The story of Jay Gatsby is nearly a century old, but his lavish lifestyle is more relevant than ever. The Federal Reserve’s attempt at a wealth effect has been successful for some Americans, but the benefits are not being felt by the majority of the nation.
The divide between people who can afford to host extravagant parties every weekend and those who can’t is at its widest since the Roaring Twenties. According to a new report from The Associated Press, the wealthiest 1 percent of Americans earned more than 19 percent of the nation’s household income last year — that is the biggest slice of the pie since 1928. Furthermore, the top 10 percent of households obtained a record-breaking 48.2 percent of total earnings in 2012.
With the help of a stock market that has more than doubled since the lows of the financial crisis, the top 1 percent of American households had pretax income of almost $400,000 last year, while the top 10 percent had income above $114,000. These figures include wages as well as capital gains from stocks and other investments.
Since stocks are most widely held among the wealthiest households, most Americans have been experiencing a less robust recovery. Yet there are several stocks investors may want to consider in order to benefit from the uneven wealth effect taking place. Here’s a look at five stocks that cater to the wealthy.
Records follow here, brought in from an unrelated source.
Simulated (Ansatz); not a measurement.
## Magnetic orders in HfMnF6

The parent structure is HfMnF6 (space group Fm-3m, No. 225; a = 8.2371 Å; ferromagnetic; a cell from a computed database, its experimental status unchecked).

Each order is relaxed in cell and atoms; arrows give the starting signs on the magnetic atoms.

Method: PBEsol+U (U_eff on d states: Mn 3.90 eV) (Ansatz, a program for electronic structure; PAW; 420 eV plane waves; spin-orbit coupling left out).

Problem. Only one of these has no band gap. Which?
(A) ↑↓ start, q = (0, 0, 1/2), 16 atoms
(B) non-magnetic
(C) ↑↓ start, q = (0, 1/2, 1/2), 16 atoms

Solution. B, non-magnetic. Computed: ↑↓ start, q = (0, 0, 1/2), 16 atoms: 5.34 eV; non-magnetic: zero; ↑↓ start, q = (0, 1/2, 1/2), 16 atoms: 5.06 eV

Michael Kors Holdings Ltd. (NYSE:KORS)
Year to Date: 46.2 percent
The Hong Kong-based company is a rapidly growing global luxury lifestyle brand that has a presence in more than 70 countries.
In the most recent quarter, revenue surged 54.5 percent to $640.9 million from $414.9 million a year earlier. Gross profit increased 58.3 percent to $397.3 million. Shares have easily outperformed competitors Ralph Lauren (NYSE:RL) and Coach (NYSE:COH) this year.
YTD: 43.8 percent
Going once, going twice, sold! Sotheby’s is a New York-based company that has been in the auction business since 1744. It operates as an auctioneer of authenticated fine art, jewelry, wine, and more. With 90 locations in 40 countries, Sotheby’s conducts some 250 auctions a year in more than 70 categories.
During the second quarter, Daniel Loeb’s Third Point hedge fund added 2 million shares of Sotheby’s to its holdings, compared to 500,000 shares at the end of the first quarter.
Goldman Sachs (NYSE:GS)
YTD: 29.4 percent
Let’s be honest, banks will always play a major role in our society. Goldman Sachs is an American multinational investment banking firm with strong ties to the wealthy. In the most recent quarter, Goldman reported earnings of $1.93 billion on revenues of $8.61 billion.
“The firm’s performance was solid especially in the context of mixed economic sentiment during the quarter,” said Lloyd C. Blankfein, chairman and CEO. “Improving economic conditions in the U.S. drove client activity and the strength of our global client franchise allowed us to deliver positive performance across a number of our businesses.”
Toll Brothers (NYSE:TOL)
YTD: 0.5 percent
The Pennsylvania-based company is the nation’s leading builder of luxury homes. For the three months ended July 31, the average price of homes delivered by Toll Brothers was $651,000, up 13 percent from $576,000 in the same period last year. Shares hit a fresh 52-week high earlier this year but have struggled in the wake of higher mortgage rates.
Tiffany & Co. (NYSE:TIF)
YTD: 37.6 percent
A diamond can also be an investor’s best friend. Tiffany & Co. is the world’s premier jeweler with a history of more than 175 years. It is based in New York City and has more than 200 stores worldwide.
Last month, Tiffany & Co. raised its full-year earnings guidance to between $3.50 and $3.60 from $3.43 to $3.53. For the quarter ended July 31, net earnings jumped 16 percent to $107 million compared to $92 million a year earlier.